Summary
In Tinley vs. Todd, 2 Harr. 290, the exception to the record was, "that no warrant or summons was issued or served, according to the act of assembly in such case made and provided."
Summary of this case from Deputy v. BettsOpinion
Fall Sessions, 1837.
CERTIORARI to Justice Harper.
Laws, for plaintiff in error.
Bates, for defendant.
The first exception to the record in this case was, "that no warrant or summons was issued and served on the said Stringer L. Tinley according to the act of assembly in such case made and provided."
The summons was in proper form, and concluded as usual, "witness the hand and seal of the said justice," c., but the seal was omitted after the justice's name. This error was pointed out; but. The Court said the exception is itself too general. The omission of the seal may be and probably is an error in copying the record; and if the exception had pointed it out the other side might have alledged diminution and obtained a further return.
2d exception. Because the oath of the constable, verifying his return to the summons, was not signed by him.
The record supported this objection, and a question arose whether the defendant in error might not yet alledge diminution. The 36th rule of court requires that "the appellant shall file particular exceptions or causes of diminution by the first Friday of the term to which to certiorari is returned;" but is the respondent limited to the same time? He cannot know in what respect the record is diminished until after exceptions filed. The record here was returned to the present term; the exceptions were filed the day before yesterday; and as there was a probability that the error pointed out was merely a clerical one, the court inclined to allow the respondent further time to procure a more accurate return if he found that an allegation of diminution would avail him any thing.

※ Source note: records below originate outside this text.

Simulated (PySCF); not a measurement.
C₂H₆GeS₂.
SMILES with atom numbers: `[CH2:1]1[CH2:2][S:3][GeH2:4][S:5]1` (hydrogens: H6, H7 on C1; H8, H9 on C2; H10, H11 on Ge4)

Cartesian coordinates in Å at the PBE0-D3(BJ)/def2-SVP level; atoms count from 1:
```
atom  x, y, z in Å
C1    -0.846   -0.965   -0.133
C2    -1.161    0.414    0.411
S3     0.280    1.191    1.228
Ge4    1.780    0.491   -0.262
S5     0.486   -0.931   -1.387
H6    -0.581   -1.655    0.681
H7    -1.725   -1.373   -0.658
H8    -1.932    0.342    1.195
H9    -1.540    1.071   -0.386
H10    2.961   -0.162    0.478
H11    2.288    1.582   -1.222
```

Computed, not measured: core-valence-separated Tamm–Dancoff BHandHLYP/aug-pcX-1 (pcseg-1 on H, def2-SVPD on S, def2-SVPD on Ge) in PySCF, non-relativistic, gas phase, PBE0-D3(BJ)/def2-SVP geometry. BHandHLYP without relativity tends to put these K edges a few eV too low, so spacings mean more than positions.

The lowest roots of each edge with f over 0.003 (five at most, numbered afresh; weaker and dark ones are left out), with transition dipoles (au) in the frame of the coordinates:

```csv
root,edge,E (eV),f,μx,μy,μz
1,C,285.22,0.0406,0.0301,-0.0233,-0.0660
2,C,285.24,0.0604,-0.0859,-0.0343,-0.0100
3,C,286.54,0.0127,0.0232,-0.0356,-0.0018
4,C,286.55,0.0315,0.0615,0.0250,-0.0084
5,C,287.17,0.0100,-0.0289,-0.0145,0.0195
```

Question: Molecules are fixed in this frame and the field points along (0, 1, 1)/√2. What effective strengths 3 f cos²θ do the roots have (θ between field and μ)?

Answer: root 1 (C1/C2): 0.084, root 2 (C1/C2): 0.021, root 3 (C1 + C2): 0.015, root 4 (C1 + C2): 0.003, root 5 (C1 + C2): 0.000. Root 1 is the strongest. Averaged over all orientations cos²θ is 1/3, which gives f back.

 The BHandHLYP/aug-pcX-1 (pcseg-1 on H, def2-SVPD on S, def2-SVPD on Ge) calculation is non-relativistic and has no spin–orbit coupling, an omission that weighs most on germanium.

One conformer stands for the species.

The record set out that the judgment was rendered against Tinley, the defendant below, by default, "after hearing the allegations and proof of the said Henry Todd, the plaintiff; and it being proved by the oath of Thomas Stevenson, a credible witness, sworn and examined on the part and behalf of the said plaintiff, that the said defendant promised and assumed to answer to the said plaintiff for the default of one James C. Jackson; that is to say, that the said Stringer L. Tinley promised and assumed in consideration of certain services rendered to him and at his request by the said James C. Jackson, to pay to the said Henry Todd the sum of ten dollars for a debt which the said James C. Jackson justly owed to the said Henry Todd, and which he had neglected and refused to pay."
The plaintiff in error now filed an affidavit setting forth that the testimony of the witness in relation to a promise by him to pay Todd a debt due to Jackson, was incorrectly stated on the record, and praying to be allowed to prove this; but
The Court said, we cannot hear the testimony. It would be a rehearing on the facts. The justice was the judge of the evidence; if he mistook the nature or effect of the proof, the party's relief was by appeal. On a certiorari we can only try the case as it stands on the record.
Diminution alledged, and continued.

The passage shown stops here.